I am a partner at the law firm of Robinson+Cole in Hartford, Connecticut, USA.  My contact information is on the contact page of my blog.  I really enjoy receiving questions, comments, suggestions and even criticism from readers.  So please e-mail me if you…

I am a partner at the law firm of Robinson+Cole in Hartford, Connecticut, USA.  My contact information is on the contact page of my blog.  I really enjoy receiving questions, comments, suggestions and even criticism from readers.  So please e-mail me if you have something to say.  For those looking for my detailed law firm bio, click here.  If you want a more light-hearted and hopefully more interesting summary, read on:

People often ask about my unusual first name, Wystan.  It’s pronounced WISS-ten.  It’s not Winston.  There is no “n” in the middle.  It comes from my father’s favorite poet, W.H. (Wystan Hugh) Auden.  I’ve grown to like the fact that because my name is unusual people tend to remember it better, even if they don’t pronounce it right (and there is no need for anyone to use my last name because I’m always the only Wystan).

I grew up in Deep River, Connecticut, a small town on the west side of the Connecticut River in the south central part of the state.  I’ve always had strong interests in history, politics and baseball.  My heroes growing up were Abraham Lincoln and Wade Boggs (at that time the third baseman for the Boston Red Sox).  I think it was my early fascination with Lincoln that drove me to practice law.  I went to high school at The Williams School in New London, Connecticut, where I edited the school newspaper, played baseball, and was primarily responsible for the installation of a flag pole near the school entrance (it seemed like every other school had one but until my class raised the money and bought one at my urging, Williams had no flag pole).  As a high school senior, my interest in history and politics led me to score high enough on a test of those subjects to be chosen as one of Connecticut’s two delegates to the U.S. Senate Youth Program, which further solidified my interest in law and government.  One of my mentors at Williams was of the view that there were far too many lawyers and I should find something more useful to do, but if I really had to be a lawyer there was always room for one more.  I eventually decided to be that “one more.”  I went on to Bowdoin College, where I wrote for the Bowdoin Orient and majored in government, but took a lot of math classes because I found college math interesting and challenging.  I then went to Columbia Law School, where I was lucky enough to be selected as one of the minions who spent their time fastidiously cite-checking and Blue booking hundred-plus-page articles in the Columbia Law Review.  I also interned in the chambers of then-Judge Sonia Sotomayor when she was a relatively new judge on the Second Circuit, my only connection to someone who now has one-ninth of the last word on what constitutes the law of our land.  I graduated from Columbia in 2001, then worked at Skadden Arps in Boston before returning to Connecticut and joining Robinson+Cole, one of the largest Connecticut-based law firms.  At the end of 2008, I was elected a partner at Robinson+Cole.

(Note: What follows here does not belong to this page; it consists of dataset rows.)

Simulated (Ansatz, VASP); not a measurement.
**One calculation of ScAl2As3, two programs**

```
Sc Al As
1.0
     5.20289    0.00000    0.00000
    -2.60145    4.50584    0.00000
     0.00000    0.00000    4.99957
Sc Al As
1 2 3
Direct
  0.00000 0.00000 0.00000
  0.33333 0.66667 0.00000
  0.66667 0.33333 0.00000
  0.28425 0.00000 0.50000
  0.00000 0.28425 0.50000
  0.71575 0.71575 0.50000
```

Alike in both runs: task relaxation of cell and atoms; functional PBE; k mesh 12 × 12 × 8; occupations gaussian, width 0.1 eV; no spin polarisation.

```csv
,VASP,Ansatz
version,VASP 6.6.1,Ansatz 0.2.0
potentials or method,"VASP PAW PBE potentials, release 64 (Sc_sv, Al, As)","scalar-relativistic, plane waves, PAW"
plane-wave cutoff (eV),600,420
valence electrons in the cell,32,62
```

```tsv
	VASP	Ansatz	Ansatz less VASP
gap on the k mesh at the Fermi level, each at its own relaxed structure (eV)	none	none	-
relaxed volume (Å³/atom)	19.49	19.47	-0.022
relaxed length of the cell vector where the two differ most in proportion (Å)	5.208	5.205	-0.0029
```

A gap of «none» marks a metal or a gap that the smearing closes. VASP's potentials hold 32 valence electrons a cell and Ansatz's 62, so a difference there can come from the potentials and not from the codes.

I’ve worked on class actions since the start of my career at Skadden.  Being in the insurance capital of Hartford, we have a national insurance litigation practice and I was fortunate to have the opportunity to work on some prominent class actions arising from the 2004 hurricanes in Florida and later Hurricane Katrina, including cases involving the applicability of the flood exclusion, statutes known as valued policy laws, and various other issues.  My interest and experience in class actions gradually led me to focus on that area.

In Connecticut courts I’ve defended various kinds of class actions that go beyond insurance, including cases involving products liability, securities, financial services and consumer contracts.

My insurance class action practice usually takes me outside of Connecticut.  I’ve had the pleasure of working on cases in various federal and state courts and collaborating with great lawyers across the country.  While class actions are an increasingly large part of my practice, I don’t do exclusively class action work.  The rest of my practice involves litigating insurance coverage cases, often at the appellate level.  That also frequently takes me outside of Connecticut.  A highlight of my career thus far was working on Standard Fire Ins. Co. v. Knowles, the U.S. Supreme Court’s first Class Action Fairness Act case.  I was Counsel of Record for Standard Fire on the cert petition, and had the pleasure of working with Ted Boutrous on the merits briefing and oral argument.

I started this blog because writing is one of my favorite things to do and I enjoy following developments in class action law, writing about them and engaging in discussion with others who have an in interest in this area.  It’s a welcome break from day-to-day practice, keeps me current, broadens my network and results in some new business.

When I’m not at my desk or flying around the country trying to save insurance companies from the plaintiffs’ bar, or attending a conference on class actions or insurance litigation (for more on those, see the Seminars/Programs page of this blog), I often can be found playing or reading with my young daughter, helping my wife with her real estate and mortgage businesses, reading a book about history or politics, or watching the Boston Red Sox (I managed to find bleacher seats for Game 2 of the 2004 World Series when Curt Schilling pitched with the bloody sock).  When the weather is good I also love to take the ferry to Block Island, Rhode Island and ride a bike or walk the trails there. If you go, I highly recommend the Clay Head Trail.